Fun and Games with JET / JS / SVM / Solaris
By mrbill on Jun 17, 2008
So this project is all about deployment. We have many (dozens of) T5220 servers, loaded with memory and disks. Within those servers, we want to deploy 36 zones each. One zone will be an MQ (Sun Java System Message Queue) instance for the local application/web zones, one zone will be a "template zone" for cloning, and 34 zones will be production zones running App Server (Sun Java System Application Server) and Web Server (Sun Java System Web Server). Of course, all of these wonderful products are part of the Sun Java Application Platform Suite, a key component of JES (Sun Java Enterprise System). There, we got all those marketing links and product names out of the way.

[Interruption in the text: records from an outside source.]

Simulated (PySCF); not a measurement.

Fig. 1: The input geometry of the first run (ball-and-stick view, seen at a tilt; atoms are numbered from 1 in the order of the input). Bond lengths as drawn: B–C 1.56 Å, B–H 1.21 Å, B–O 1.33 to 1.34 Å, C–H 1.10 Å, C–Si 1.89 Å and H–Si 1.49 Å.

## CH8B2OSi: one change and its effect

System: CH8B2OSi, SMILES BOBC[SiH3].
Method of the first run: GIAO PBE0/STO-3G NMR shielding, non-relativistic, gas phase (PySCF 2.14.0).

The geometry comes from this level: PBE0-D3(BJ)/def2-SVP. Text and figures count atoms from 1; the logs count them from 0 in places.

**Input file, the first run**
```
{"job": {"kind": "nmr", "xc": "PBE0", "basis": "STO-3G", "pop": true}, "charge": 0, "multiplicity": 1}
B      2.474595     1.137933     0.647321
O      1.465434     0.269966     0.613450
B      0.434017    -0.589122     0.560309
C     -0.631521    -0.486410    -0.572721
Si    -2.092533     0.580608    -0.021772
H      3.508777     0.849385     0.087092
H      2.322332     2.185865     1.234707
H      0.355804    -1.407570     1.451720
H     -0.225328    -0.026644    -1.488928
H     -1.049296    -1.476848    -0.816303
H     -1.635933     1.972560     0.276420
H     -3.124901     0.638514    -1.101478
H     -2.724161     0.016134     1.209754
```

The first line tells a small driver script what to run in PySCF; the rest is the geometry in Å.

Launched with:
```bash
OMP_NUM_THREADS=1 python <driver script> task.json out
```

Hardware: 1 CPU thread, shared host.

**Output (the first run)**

So this deployment architecture has several key dependencies and local requirements that presented "challenges". By "challenges", I mean decisions written in stone before the project started that make those of us doing the implementation react by rolling our eyes, sighing heavily, or responding with "Ummm... are you sure you want to do that?". Some key examples of the requirements include:
Full Root zones
Multiple dedicated filesystems per zone
Separate /var filesystem, global and local zones
Live Upgrade in global and local zones
ZFS is not an option, Solaris Volume Manager and UFS only
Global zone deployed with all local zone filesystems created and waiting
Local zones deployed on demand using the pre-created filesystems
The provisioning servers (N1SPS and N1SM) will be clustered
The whole thing must fit on the internal disk drives
Easy, right? Yeah, nothing in there really looks like a show-stopper. Maybe some stuff that isn't "de-facto standard", or "traditional", or even "the easy way to do it". Now throw in the final requirement. From the first day that you stick a Solaris installation DVD into the machine until the "final release" of the deployment framework into the test environment is 60 days. Yeah. 60. A total of 60 days to get Jumpstart, JET, N1SPS, N1SM and Solaris Cluster all up, running, configured, and production ready, integrated into the existing customer IT environment and standards. Sure, no problem.
So step one, we need a solid foundation to build this stack on. This means having a standard flar image to deploy with. We configured a Jumpstart/JET server in our development lab, and started brainstorming our best guess as to what we would need at the end of the project as far as features, functionality, and configuration. We knew that the flar image was going to be a "frequent revision" item. So step one, to reduce deployment and patching times, and to reduce exposure, "minimize" the Solaris image on the production systems. There were over 1400 packages in the image that the customer was using (SUNWCall). This included Xwindows, Gnome, audio, CDE, demo stuff, and lots of other goodies that we knew we wanted to strip out for a headless server. My cohort started stripping out packages from SUNWCall, tracking dependencies and installation order as he went. I started with the "minimum" Metaclusters (SUNWCrnet and SUNWCmreq) and worked my way up, hoping that we would meet in the middle somewhere with a minimum of conflicts.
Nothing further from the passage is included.